The Cirrus VK-30 is a single-engine pusher-propeller homebuilt aircraft originally sold as a kit by Cirrus Design (now called Cirrus Aircraft), and was the company's first model.

As a kit aircraft the VK-30 is a relatively obscure design with few completed aircraft flying. Its most important legacy is that the work done on developing and marketing the aircraft convinced the designers that the best way to proceed in the future was with a more conventional layout and with a certified production aircraft. Thus the lessons of the VK-30 were directly responsible for the design of the Cirrus SR20 and SR22, which have been the best-selling four-to-five-seat fixed wing aircraft in the world for the last fourteen consecutive years.

The VK-30 design was conceived in the early 1980s as a kit plane project by three college students, Jeff Viken and Alan Klapmeier from Wisconsin’s Ripon College, and Alan's brother, Dale Klapmeier, who was attending the University of Wisconsin at Stevens Point. Jeff Viken's wife, Sally, designed the VK-30’s flap system. Together, in the Klapmeiers' parents' barn in rural Sauk County, Wisconsin, they formed Cirrus Design as the company to produce the VK-30 (VK standing for Viken-Klapmeier).

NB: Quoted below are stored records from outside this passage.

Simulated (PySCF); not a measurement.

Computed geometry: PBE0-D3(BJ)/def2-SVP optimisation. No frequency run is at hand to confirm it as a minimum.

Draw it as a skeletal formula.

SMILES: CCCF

The aircraft has an all-composite construction, and was designed to achieve natural laminar flow over the fuselage as well as the wing and tail surfaces to provide a very low-drag design—using a NASA NLF(1)-0414F airfoil. The prototype incorporated some parts from production aircraft, including the nose gear from a Piper Cherokee and the main landing gear from a Lake LA-4. The VK-30 was designed to be a five-seat aircraft from the start, which made it considerably larger than most other amateur-built aircraft of its day. It incorporated a mid-engine design, driving a three-bladed pusher propeller behind the tail through an extension shaft. The powerplant was a Continental IO-550-G developing 300 hp (224 kW).